The drumbeat grows louder for increased foreign aid. The United Nations Millennium Development Goals aim to halve extreme poverty, provide universal primary education, and end the spread of HIV/AIDS. One thing is needed to do all this and much else – more money from rich nations.

The foreign aid debate is quite odd. Few ask the obvious question – does foreign aid actually help the poor?

True, aid bestows benefits. It scores political points for politicians that demand it; assuages rich-nation guilt; and makes those who favour government solutions very happy.

But I want my foreign aid tax dollars to help the poor.
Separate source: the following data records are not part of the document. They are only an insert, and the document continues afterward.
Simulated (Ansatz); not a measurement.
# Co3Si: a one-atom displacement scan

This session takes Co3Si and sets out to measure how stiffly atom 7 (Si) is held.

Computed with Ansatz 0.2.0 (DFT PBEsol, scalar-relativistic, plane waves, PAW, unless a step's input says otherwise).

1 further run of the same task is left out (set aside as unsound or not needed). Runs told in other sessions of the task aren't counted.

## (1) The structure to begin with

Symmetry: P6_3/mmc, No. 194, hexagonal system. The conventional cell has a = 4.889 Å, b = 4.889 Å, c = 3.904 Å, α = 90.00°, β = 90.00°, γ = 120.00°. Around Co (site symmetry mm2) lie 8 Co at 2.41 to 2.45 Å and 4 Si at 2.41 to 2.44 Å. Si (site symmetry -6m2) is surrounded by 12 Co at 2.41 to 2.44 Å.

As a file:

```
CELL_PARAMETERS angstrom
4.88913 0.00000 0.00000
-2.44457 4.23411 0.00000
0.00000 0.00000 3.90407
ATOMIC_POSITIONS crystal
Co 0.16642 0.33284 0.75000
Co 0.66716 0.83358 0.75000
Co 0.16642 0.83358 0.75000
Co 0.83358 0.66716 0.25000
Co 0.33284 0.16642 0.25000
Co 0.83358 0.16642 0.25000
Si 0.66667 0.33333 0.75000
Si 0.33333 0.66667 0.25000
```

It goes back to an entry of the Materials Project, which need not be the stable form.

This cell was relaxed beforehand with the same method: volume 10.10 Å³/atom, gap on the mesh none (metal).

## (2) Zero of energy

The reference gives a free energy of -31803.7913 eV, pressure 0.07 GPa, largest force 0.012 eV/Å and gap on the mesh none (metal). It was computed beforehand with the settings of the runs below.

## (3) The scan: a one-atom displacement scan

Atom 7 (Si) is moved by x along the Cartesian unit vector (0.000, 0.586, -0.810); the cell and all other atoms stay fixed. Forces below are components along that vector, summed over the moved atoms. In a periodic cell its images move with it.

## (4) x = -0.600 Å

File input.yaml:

Over the past 10 years, starting with seminal work by Peter Boone of the London School of Economics, researchers have used sophisticated empirical techniques to compare developing nations that have similar economic conditions but receive different levels of foreign aid.

The results can be succinctly summed up: Overall, foreign aid has no track record – zero – of creating prosperity. We are sending money abroad in a fit of self-indulgence to please ourselves, not to help the poor.

In this year’s Economic Freedom of the World Report New York University economist William Easterly, a world leader in development research, examines the impact of foreign aid and compares it to economic freedom in boosting prosperity. The report is published by independent research institutes in over 70 nations, led by Canada’s Fraser Institute.

Like others, Easterly finds the data show no evidence of any positive impact of foreign aid. In fact, there is weak statistical evidence that foreign aid slows economic growth but Easterly cautions that this result requires more research.

On the other hand, he finds that economic freedom – free markets – clearly boosts growth. Nobel Laureate Douglass North calls The Fraser Institute’s economic freedom report “the closest thing” available to an analytical description of efficient free markets.

Two distinctions are useful: firstly, between humanitarian aid, in the case of natural disasters, famine, epidemics, etc., and that of economic development aid. The first can be a moral obligation; the second is a failure. The second distinction is between true economic freedom and all-too-common crony capitalism, which is just another way for powerful governments and officials to reward their friends.

That brings us to another curious aspect of the foreign aid debate – most everyone, including the most outspoken foreign aid advocate, has all the information needed to know that foreign aid fails and markets succeed.

Sub-Saharan Africa is an aid magnet -- $400 billion has flowed in since 1970. If foreign aid worked, Africa would be humming with prosperity. In fact, the living conditions of most Africans deteriorated sharply during the aid deluge.

There are exceptions. Botswana, for example, has the highest level of economic freedom in Africa and is one of the few nations where the lives are improving.

On the other hand, places once poorer than much of Africa, such as South Korea, Singapore, Taiwan, and Hong Kong, moved to free markets at home and globalism in trade. The result was unimaginably better lives for the citizens of these nations, not through foreign aid but because of economic freedom. In South America, the freest economy, that of Chile, has led the continent in economic growth and poverty reduction by a wide margin.

What about the poverty trap – the argument that poor nations don’t have enough money to save and invest and therefore need an outside boost? Easterly finds that poor nations actually grow more quickly than free nations, unless they are hobbled by lack of economic freedom.

Why is this? Again common sense provides the answer. Individuals and families, when free to do so, look after themselves better than heroic government. And it is autocratic governments that absorb directly and indirectly the lion’s share of foreign aid.

These governments are all too often most interested in looking after the interests of the political elite that supports them and buying a better military to deal with everyone else. That sounds harsh, but you’ll often find fleets of Mercedes for government officials in aid-receiving nations while the poor stay poor.

The next time you hear someone condemn free markets and demand more foreign aid, see if they can connect the dots of knowledge they already possess.

Ask them to name just one nation that has produced better lives for its citizens through foreign aid; just one nation that has produced better lives for its citizens without economic freedom; just one nation that has had stable economic freedom (not crony capitalism) that has not improved the lives of its citizens over time.

Then ask them again about the evils of free markets and virtues of foreign aid.